The company framed the program as a way to adjust its cost structure and let some employees decide whether to stay or begin a new chapter. Bell Canada's parent, BCE Inc., has used similar tools recently.

For HR executives, a key strategy in Rogers’ program may be how voluntary exit programs can trim unwanted employees to streamline the workforce and avoid getting caught up in legal quagmires, according to two employment lawyers.

Lower cost, less legal risk

Lior Samfiru, national managing co-partner at Samfiru Tumarkin in Toronto, says employers consistently reach for voluntary buyouts for cost reasons as well as the ability to shift workforce demographics without crossing legal lines.

On cost, Samfiru is blunt about why a buyout program is cheaper than a mass termination, particularly at companies like Rogers where long-tenured employees would otherwise command significant severance. “With a termination, the law dictates what you have to pay employees, and that amount can be very significant,” he says. “A lot of these employers like Rogers have long-service employees, and that severance can add up quickly with a buyout or a voluntary package — there's no requirement to pay anything, it's really what you and the employee agree to.”

The next rationale is more legally delicate — and perhaps the most strategically useful. Employers can’t lawfully push out older workers or weaker workers without cause, but a well-structured voluntary program tends to attract them disproportionately, says Samfiru.

“An employer can’t decide to just let people go because they're older — that would be a human rights violation and it's completely illegal,” he says. “But if they offer voluntary exit packages, older employees who may be closer to retirement are going to be more likely to accept than, say, someone who’s younger and in the beginning of their career.”

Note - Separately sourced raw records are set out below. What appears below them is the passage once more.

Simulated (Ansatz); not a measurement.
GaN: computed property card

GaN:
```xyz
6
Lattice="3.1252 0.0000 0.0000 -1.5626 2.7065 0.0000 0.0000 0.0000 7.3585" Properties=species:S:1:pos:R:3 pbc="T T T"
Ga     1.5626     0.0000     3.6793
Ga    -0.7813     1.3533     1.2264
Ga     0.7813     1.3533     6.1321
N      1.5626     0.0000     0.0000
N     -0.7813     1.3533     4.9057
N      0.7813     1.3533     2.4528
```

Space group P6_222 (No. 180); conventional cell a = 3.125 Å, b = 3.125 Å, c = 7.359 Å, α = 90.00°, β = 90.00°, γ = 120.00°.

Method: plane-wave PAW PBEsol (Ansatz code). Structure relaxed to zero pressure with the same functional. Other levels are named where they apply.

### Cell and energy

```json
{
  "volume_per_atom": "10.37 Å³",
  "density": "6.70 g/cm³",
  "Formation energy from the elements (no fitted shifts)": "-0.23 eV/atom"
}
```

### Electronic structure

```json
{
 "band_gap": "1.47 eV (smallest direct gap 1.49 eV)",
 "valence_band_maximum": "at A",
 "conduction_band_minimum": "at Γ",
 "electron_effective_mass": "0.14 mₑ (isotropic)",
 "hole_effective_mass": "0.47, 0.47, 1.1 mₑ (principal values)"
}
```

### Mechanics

Enticing the right people to leave

Christopher Sinal, a management-side labour and employment lawyer at Siskinds Law Firm in London, Ont., frames the strategy as a balancing act between legal obligations and operational capacity, where a broad layoff can leave an employer short-staffed, while working-notice arrangements may not be feasible for cash-strapped businesses.

“A voluntary exit package allows you to potentially entice those people who may be thinking about leaving anyway, which at any time in a larger organization is going to be a percentage of your workforce,” Sinal told HRD Canada in a previous interview. He adds that "making the voluntary exit package available does not necessarily mean that you are guaranteeing that everyone who wants I think advantage of it can."

For HR leaders, the real upside goes beyond severance math. Sinal points to a pattern in which the first to raise their hands are often employees the organization would quietly have liked to move along anyway.

"A lot of times when you start this process, the initial takers are ones who may not have been your top performers and may not have been people that were particularly satisfied at their job to begin with," he says. “And rather than having to go through the process of potentially transitioning them out of employment with all of the potential pitfalls that go along with that, you in fact have been able to end that relationship that may not have been particularly productive, but in a way where everyone’s dignity is intact.”

Actual uptake much lower

In a voluntary program, the employer must forecast take-up rather than dictate it, and Samfiru cautions the math can go sideways.

"While Rogers may have offered this to half their employees, I'm sure they don’t want half of their employees to be gone,” he says. “They probably couldn't function in that situation, but they know that a significant amount is not going to accept it.”

According to an August 2025 survey by Mercer, the average voluntary turnover rate in Canada is 10.2 per cent. National Bank analyst Adam Shine wrote in a note to clients following Rogers’ announcement that it would be “unlikely” that the actual number of Rogers employees who take the offer would approach the number who received it, reported the Financial Post.

“Rogers has done voluntary programs in the past, with the scale/uptake of these always well below what’s otherwise being implied by and extrapolated,” wrote Shine, noting that Rogers’ voluntary departure program was restricted to certain employees.

“One of the most important things is making it so that the program is bold and underlined voluntary,” Sinal says. “It needs to be something that you’re making available to employees if they want it.”

Even a well-priced package can backfire if employees read it as a warning shot. Sinal says generational expectations shape how voluntary programs are received, with older workers often viewing them as a retirement off-ramp and younger employees more likely to read them as a sign of trouble. The remedy lies in groundwork done before any announcement — and in tailoring offers to what employees value, whether pensionable service, extended health benefits or long-term disability coverage, he says.